Thanksgiving

Dec 04, 2005 22:45

So a few weeks ago I got a "Thanksgiving Letter" from one of my relatives. It's the usual thing, I suppose, listing all the nice things that have happened over the year, and placing the not-so-nice things in a better light. Well, it was clear that the person who wrote the letter was not my relative, but my relative's spouse, because some of the cool things that I knew my relative had done (like visit New York, where I gave a guided tour and caught up after not seeing one another for YEARS) wasn't even mentioned.

But that was just the first thing that bothered me. As I looked over the letter again, it had that rote, supercilious kind of feel to it. Like that's the kind of stuff you're supposed to say. Like entertainers who thank God when they get an award (and very few of them actually mean it).

And that really bothered me. It made me think of those Calvinists who acted like arrogant superior prudes to prove they had Grace--because Grace was imparted on a predetermined basis--slots in heaven were already doled out before people were born--and only people with Grace would go to heaven.

It's all about focusing on the wrong things. A lot of bad things have happened to me this year. I got fired from a job. I lost an uncle who was very important to me. My boyfriend lives on the other side of the planet. I watch my parents get older and wish they could just freeze in time.

But a lot of good things happened, too. I got fired. It was a crappy job at a crappy place. It'd be perfect for someone else, but it was a match made in hell for me. I found my sweetie--no matter where he may be, he's there for me. I got to go home and see my folks, and we hung out and got a new kitten (an adorable little soot-smudge of a cat: all black, nose and footpads included, with a broken squeak of a meow and two great big green eyes). I can visit, share lunch, or chat with those people who are important to me every day if I like. I got a job. I got some personal wakey-wakey in the form of so many things it'd take another post just to get them all down. I've got unimaginably good friends who help keep me in line when I'm all messed up in the head.
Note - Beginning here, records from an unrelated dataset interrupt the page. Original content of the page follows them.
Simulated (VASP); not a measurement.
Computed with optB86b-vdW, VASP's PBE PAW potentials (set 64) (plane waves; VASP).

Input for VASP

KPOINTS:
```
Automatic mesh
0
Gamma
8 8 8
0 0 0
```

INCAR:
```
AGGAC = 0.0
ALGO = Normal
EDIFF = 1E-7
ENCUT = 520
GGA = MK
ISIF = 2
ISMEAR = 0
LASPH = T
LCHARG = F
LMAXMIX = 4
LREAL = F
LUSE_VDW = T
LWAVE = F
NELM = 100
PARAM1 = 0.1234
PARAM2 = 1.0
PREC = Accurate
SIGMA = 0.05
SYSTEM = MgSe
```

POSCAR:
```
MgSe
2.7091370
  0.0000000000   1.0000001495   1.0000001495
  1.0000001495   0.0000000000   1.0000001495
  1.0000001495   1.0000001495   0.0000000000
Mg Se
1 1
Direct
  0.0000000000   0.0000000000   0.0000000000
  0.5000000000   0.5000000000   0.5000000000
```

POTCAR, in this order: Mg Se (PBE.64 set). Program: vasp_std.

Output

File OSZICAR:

But I don't go writing a letter saying that I'm all pseudopiously thankful for them. And maybe that's what bothers me about the letter--it was an underhanded way of attracting attention, egocentricity sheathed in ostensibly good intention. I've got theories about why society is sucking the great big one right now, and this is one of those reasons--self-importance, arrogance at the cost of others.

Anywa, the upshot of all of this is that I actually sat down and thought long and hard about what there was to be thankful for, and why, and to whom it was owed. So, with that said:

I am grateful, in part and in whole, for those things and people in my life that sustain me and keep me going, and keep me rooted to the ground when I threaten to go floating away on a geyser of panic or self-importance. I am not necessarily grateful to a higher being, or to random chance, or to anything in particular. I don't necessarily believe that gratefulness must be transitive. But I'm mindful of these things, moreso now than I have been in the past. And though I feel I'm at a crossroads right now, that I've got some serious things to parse through right now, it's not so bad. Good will come of it. Not without hard work from me, but that's only to be expected.

So, er, thanks. Yeah. See y'all tomorrow.